This is the limit of the power of the modern newspaper of large circulation, the newspaper that appeals to the grey element, to the average democratic man, the newspaper of the deliquescence, and if our previous conclusion that human society has ceased to be homogeneous and will presently display new masses segregating from a great confusion, holds good, this will be the limit of its power in the future. It may undergo many remarkable developments and modifications,[2] but none of these tend to give it any greater political importance than it has now. And after all, our considerations of the probable developments of the party machine give us only negative results, so long as the grey social confusion continues. Subject to that continuance the party machine will probably continue as it is at present, and Democratic States and governments follow the lines upon which they run at the present time.

Now, how will the emergent class of capable men presently begin to modify the existing form of government in the ostensibly democratic countries and democratic monarchies? There will be very many variations and modifications of the methods of this arrival, an infinite complication of detailed incidents, but a general proposition will be found to hold good. The suppression of the party machine in the purely democratic countries and of the official choice of the rich and privileged rulers in the more monarchical ones, by capable operative and administrative men inspired by the belief in a common theory of social order, will come about—peacefully and gradually as a process of change, or violently as a revolution—but inevitably as the outcome either of the imminence or else of the disasters of war.

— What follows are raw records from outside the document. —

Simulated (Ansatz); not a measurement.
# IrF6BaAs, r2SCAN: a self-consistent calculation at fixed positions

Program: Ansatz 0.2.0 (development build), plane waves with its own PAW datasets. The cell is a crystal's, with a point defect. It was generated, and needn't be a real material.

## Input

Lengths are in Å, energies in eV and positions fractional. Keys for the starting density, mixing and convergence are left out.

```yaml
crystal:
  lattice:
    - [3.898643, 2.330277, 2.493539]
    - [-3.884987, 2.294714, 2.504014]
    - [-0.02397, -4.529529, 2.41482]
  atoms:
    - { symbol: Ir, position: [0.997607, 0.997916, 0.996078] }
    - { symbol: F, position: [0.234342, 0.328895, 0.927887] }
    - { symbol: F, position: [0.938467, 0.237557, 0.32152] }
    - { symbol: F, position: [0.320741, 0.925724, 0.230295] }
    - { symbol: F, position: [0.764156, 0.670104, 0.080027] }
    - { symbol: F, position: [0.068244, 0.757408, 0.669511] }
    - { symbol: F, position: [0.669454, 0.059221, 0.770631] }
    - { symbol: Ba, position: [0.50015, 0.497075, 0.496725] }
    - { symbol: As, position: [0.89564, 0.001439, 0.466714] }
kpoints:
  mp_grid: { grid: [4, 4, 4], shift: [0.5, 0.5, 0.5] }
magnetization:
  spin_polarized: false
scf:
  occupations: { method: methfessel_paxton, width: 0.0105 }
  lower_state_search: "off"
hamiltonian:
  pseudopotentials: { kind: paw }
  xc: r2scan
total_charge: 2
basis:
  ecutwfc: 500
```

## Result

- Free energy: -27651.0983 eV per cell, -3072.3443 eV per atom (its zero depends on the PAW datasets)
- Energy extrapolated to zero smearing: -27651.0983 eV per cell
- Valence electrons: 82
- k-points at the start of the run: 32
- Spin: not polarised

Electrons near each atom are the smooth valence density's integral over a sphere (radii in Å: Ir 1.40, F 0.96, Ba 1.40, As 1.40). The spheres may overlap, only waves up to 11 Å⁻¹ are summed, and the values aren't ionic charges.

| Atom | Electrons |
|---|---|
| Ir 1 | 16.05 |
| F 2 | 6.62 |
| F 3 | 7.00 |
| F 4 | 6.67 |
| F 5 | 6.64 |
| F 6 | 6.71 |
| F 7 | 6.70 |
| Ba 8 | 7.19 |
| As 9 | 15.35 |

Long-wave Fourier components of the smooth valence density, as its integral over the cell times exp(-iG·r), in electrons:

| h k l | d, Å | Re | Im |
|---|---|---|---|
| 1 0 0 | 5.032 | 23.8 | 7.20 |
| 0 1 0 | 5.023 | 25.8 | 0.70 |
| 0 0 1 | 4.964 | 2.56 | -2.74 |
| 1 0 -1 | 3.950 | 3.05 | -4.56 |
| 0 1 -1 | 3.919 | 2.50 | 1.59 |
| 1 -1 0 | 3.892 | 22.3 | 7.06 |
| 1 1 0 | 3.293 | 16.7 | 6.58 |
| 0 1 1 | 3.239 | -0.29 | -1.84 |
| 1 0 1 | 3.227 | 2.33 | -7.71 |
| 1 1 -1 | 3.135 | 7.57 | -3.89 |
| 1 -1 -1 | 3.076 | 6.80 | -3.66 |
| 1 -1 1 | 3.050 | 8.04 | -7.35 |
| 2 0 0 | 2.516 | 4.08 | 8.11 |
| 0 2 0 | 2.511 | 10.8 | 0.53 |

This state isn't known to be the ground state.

That all these governments of confusion will drift towards war, with a spacious impulse and a final vehemence quite out of comparison greater than the warlike impulses of former times, is a remarkable but by no means inexplicable thing. A tone of public expression, jealous and patriotic to the danger-point, is an unavoidable condition under which democratic governments exist. To be patriotically quarrelsome is imperative upon the party machines that will come to dominate the democratic countries. They will not possess detailed and definite policies and creeds because there are no longer any detailed and definite public opinions, but they will for all that require some ostensible purpose to explain their cohesion, some hold upon the common man that will ensure his appearance in numbers at the polling place sufficient to save the government from the raids of small but determined sects. That hold can be only of one sort. Without moral or religious uniformity, with material interests as involved and confused as a heap of spelicans, there remains only one generality for the politician's purpose, the ampler aspect of a man's egotism, his pride in what he imagines to be his particular kind—his patriotism. In every country amenable to democratic influences there emerges, or will emerge, a party machine, vividly and simply patriotic—and indefinite upon the score of any other possible consideration between man and man. This will hold true, not only of the ostensibly democratic states, but also of such reconstituted modern monarchies as Italy and Germany, for they, too, for all their legal difference, rest also on the grey. The party conflicts of the future will turn very largely on the discovery of the true patriot, on the suspicion that the crown or the machine in possession is in some more or less occult way traitorous, and almost all other matters of contention will be shelved and allowed to stagnate, for fear of breaking the unity of the national mechanism.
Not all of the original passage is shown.